Diff for "AutomaticIndexing"

Differences between revisions 2 and 3

Overall Aims

The purpose of this task is to develop a component which will automatically index new material and add the resultant material to a running wayback instance. The essential requirement is that in some reasonably timely fashion (for example within at most three days since harvesting) any harvested webpage should be discoverable via wayback. We have two basic tools to achieve this task:

ExtractWaybackCDXBatchJob for harvested arc files, and
ExtractDeduplicateCDXBatchJob for dedup records in metadata files

(So every file in the repository needs to be indexed by one batch-job or the other.)

Files returned by these batch-jobs are unsorted, but are ready for sorting. They require no other post-processing.

Architectural Constraints

A major constraint on the architecture is that we can only know what files are available in a given replica of the archive. We cannot easily determine what files are missing due to, e.g., machine downtime. In order to ensure that any missed files are indexed later we therefore need to maintain a list of files which have been indexed, for example in a relational database.

In our batch architecture, the client only knows the number of files on which the batch job was successfully run, not their names. Therefore a strategy to ensure that all files are indexed could be as follows:

Select a set of un-indexed files (either all data or all metadata files) from the database
ii. Create a batch job to index only these files by calling FileBatchJob.processOnlyFilesNamed(List<String> specifiedFilenames) iii. If the standard output shows that the number of files processed is as expected, keep the output and mark all these files as indexed in the database iv. Otherwise just throw away the output and select a new set of files to index

In this way we can exploit a controllable amount of concurrency by specifying how many files to index in each batch job.

Overall Architecture

The WaybackIndexer should consist of two separate components:

A WaybackBatchIndexerApplication. This is the component which maintains a list of files in the archive (via FileListJob) and starts batch jobs to index any and all files not yet indexed. This application could be parameterized to index either data files or metadata files and one instance of each could be started. In this case, the database would need to run in standalone mode.
A WaybackIndexAggregatorApplication. This component scans the output directories of WaybackBatchIndexer, takes any new files found, sorts them, and merges the result into existing sorted index files.

It should be possible not only to run these two components separately but to develop them relatively independently of each other as the only interface between them is the filesystem.

Functional Description

!WaybackBatchIndexer

The indexer runs on a timer - for example once per day - or possible simply with a wait(ONE_DAY) between runs. It maintains a relational database showing which files have been indexed and possibly also which files are known but have not yet been indexed. The suggested architecture of the database is a standalone derby RDBMS server with a Hibernate-annotation O-R storage layer. (This will help to keep developmental overhead to a minimum as generic DAOs can be generated automatically.) Once per day (e.g.) a complete list of all files in the archive is fetched and any new files are added to the DB. The indexer generates a list of all files not yet indexed and creates batch jobs to index these files in small groups. On completion of a job, the standard output is checked for success on all files. If the job was successful, the batch output file is moved to a suitable directory and the DB is updated to reflect that the given files have been indexed.
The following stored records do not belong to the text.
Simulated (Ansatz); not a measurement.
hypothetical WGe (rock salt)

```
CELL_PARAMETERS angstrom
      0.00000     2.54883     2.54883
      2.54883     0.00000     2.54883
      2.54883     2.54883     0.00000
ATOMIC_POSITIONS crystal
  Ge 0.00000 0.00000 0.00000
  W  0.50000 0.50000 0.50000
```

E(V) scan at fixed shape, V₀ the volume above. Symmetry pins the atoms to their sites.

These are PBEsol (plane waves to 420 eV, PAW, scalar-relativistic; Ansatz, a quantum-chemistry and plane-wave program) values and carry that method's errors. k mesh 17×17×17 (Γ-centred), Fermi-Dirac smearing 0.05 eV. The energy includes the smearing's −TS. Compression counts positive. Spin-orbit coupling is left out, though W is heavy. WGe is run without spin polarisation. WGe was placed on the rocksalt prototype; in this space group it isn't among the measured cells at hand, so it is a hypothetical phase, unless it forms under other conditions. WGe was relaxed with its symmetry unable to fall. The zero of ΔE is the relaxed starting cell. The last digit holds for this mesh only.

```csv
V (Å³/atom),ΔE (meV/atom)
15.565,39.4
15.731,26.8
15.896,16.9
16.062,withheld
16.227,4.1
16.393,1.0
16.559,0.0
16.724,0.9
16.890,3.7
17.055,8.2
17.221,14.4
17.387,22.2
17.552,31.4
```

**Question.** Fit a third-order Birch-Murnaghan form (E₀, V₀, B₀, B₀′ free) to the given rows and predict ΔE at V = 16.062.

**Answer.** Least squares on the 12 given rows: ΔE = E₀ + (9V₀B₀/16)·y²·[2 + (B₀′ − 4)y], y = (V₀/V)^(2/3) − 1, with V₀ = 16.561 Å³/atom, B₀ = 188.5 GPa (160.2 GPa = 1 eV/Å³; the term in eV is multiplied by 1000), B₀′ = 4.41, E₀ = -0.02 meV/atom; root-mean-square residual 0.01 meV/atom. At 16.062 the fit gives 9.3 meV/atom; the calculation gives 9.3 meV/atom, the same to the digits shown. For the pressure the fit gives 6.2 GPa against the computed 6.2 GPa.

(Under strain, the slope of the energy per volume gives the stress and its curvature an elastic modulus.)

An important issue is how to select which files to clump together in batch jobs. In particular, any missing files will cause timeouts and result in the output from successfully indexed files being thrown away. One strategy is the following:

In the database, each file has a field "NumberOfTimesFailed" initialised to zero
This is incremented any time the given file is part of a batch job which fails
Not yet indexed files are selected (queued) by date order (most recent first) and in reverse order of NumberOfTimesFailed

We could also tune the algorithm so that, for example, files which have failed multiple times are subsequently indexed one at a time. This will allow us to rescue files which have "gotten a bad reputation" by ending up near actually missing or damaged files in the queue. We should also manually inspect the database for files which cannot be indexed.

!WaybackIndexAggregator

This component watches the output directory from the WaybackBatchIndexer. It runs as a timer - for example one per hour. Any new files found are passed to the unix sort command to create a single sorted file. This sorted file is then merged, also via unix sort, with a pre-existing sorted file known to wayback.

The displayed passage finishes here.